The Adelphi, Md., university runs two critical Web-enabled applications: PeopleSoft, for human resources and finance administration, and WebTycho, a proprietary learning-management system. As the university grew, controlling performance of these applications became difficult, he recalls.

"We were continually having to buy new networking hardware just to keep things static," Chottiner says, noting that his core network is composed of Cisco gear. "And we kept buying more network bandwidth, but we realized we weren't solving the problem that way - we were just spending more money."

The answer came in a pair of Juniper Networks' DX3250 application-acceleration appliances. Based on technology Juniper acquired in April from Redline Networks, the gear not only improves performance of critical Web applications, but also handles security via an integrated intrusion-prevention system.

"Anybody who has a Web app [for] customers or clients needs to look at [application-aware networking], because people don't have much patience anymore," Chottiner says. "If it's an underperforming Web site, or it's difficult to navigate, they don't come back."
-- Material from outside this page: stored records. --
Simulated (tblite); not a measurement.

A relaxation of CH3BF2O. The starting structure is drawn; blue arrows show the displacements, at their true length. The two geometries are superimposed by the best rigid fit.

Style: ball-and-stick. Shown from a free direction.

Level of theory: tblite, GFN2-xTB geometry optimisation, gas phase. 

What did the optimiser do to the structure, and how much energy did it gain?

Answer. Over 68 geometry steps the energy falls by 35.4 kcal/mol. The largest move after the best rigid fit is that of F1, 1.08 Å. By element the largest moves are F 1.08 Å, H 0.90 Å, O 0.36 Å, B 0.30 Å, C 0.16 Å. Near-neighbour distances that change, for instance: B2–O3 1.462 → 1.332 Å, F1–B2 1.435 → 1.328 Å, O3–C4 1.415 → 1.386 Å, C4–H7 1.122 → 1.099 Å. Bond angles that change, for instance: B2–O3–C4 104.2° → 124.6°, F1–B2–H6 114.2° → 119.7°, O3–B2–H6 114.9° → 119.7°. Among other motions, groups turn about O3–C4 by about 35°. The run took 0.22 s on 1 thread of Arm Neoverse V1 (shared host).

UMUC's case is becoming the norm, especially as more organizations consolidate and centralize their servers and applications for better security and accountability, analysts say. The bulk of these newly centralized applications weren't designed to run across the wide area. They use protocols, such as MAPI, designed for an environment in which the client is no more than 100 meters from the server. "The protocols are very chatty, and with applications being hosted in Chicago and serving people in Bangalore and China, performance gets bad fast," says Joe Skorupa, a research director at Gartner.

Application performance will get worse as organizations begin moving to Web services and service-oriented architectures (SOA), he says, adding that with the expected upturn in SOA applications, the market for application acceleration and application-aware networking is poised to reach $1.5 billion this year.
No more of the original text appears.